Intel® C++ Compiler 16.0 User and Reference Guide

Using Reducers - A Simple Example

This example illustrates use of reducers in accumulating a sum in parallel. Consider the following serial program, which repeatedly calls a compute() function and accumulates the answers into the total variable.

#include <iostream>

unsigned int compute(unsigned int i)
{
   return i; // return a value computed from i
}

int main(int argc, char* argv[])
{
   unsigned long long int n = 1000000;
   unsigned long long int total = 0;

   // Compute the sum of integers 1..n
   for(unsigned int i = 1; i <= n; ++i)
   {
     total += compute(i);
   }

   // the sum of the first n integers should be n * (n+1) / 2
   unsigned long long int correct = (n * (n+1)) / 2;

   if (total == correct)
     std::cout << "Total (" << total
               << ") is correct" << std::endl;
   else
     std::cout << "Total (" << total
               << ") is WRONG, should be "
               << correct << std::endl;
   return 0;
}

Converting this program to an Intel® Cilk™ Plus program and changing the for to a cilk_for causes the loop to run in parallel, but creates a data race on the total variable. To resolve the race, you can make total a reducer; specifically, a reducer<op_add>, defined for types that have an associative + operator. The changes are shown below.

#include <cilk/cilk.h>
#include <cilk/reducer_opadd.h>
#include <iostream>

unsigned int compute(unsigned int i)
{
   return i; // return a value computed from i
}
int  main(int argc, char* argv[])
{
   unsigned long long int n = 1000000;
   cilk::reducer< cilk::op_add<unsigned long long int> > total (0);

   // Compute 1..n
   cilk_for(unsigned int i = 1; i <= n; ++i)
   {
     *total += compute(i);
   }

   // the sum of the first N integers should be n * (n+1) / 2
   unsigned long long int correct = (n * (n+1)) / 2;

   if ( total.get_value() == correct)
     std::cout << "Total (" <<  total.get_value()
               << ") is correct" << std::endl;
   else
     std::cout << "Total (" <<  total.get_value()
               << ") is WRONG, should be "
               << correct << std::endl;
   return 0;
}

The following changes in the serial code show how to use a reducer:

  1. Include the appropriate reducer header file (cilk/reducer_opadd.h).

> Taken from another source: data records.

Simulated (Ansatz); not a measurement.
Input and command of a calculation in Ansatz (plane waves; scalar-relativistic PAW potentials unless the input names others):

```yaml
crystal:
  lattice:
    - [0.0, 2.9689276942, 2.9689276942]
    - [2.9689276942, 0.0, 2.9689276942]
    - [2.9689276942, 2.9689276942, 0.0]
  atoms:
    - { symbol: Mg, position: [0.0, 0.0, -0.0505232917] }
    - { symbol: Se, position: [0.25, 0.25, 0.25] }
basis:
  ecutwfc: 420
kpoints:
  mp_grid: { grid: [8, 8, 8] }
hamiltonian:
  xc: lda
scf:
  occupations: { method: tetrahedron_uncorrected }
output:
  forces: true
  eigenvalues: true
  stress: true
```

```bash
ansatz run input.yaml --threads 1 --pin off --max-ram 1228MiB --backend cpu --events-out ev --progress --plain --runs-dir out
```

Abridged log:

  2. Declare the reduction variable as a reducer< op_kind<TYPE> > rather than as a TYPE.

  3. Introduce parallelism, in this case by changing the for loop to a cilk_for loop.

  4. In the parallel code, change references to the original variable to dereferences of the reducer variable (*total).

  5. Retrieve the reducer's final value after all parallel strands have synchronized; in this case, after the cilk_for loop is complete (total.get_value()).

Note

Reducers are C++ class objects that cannot be copied or assigned.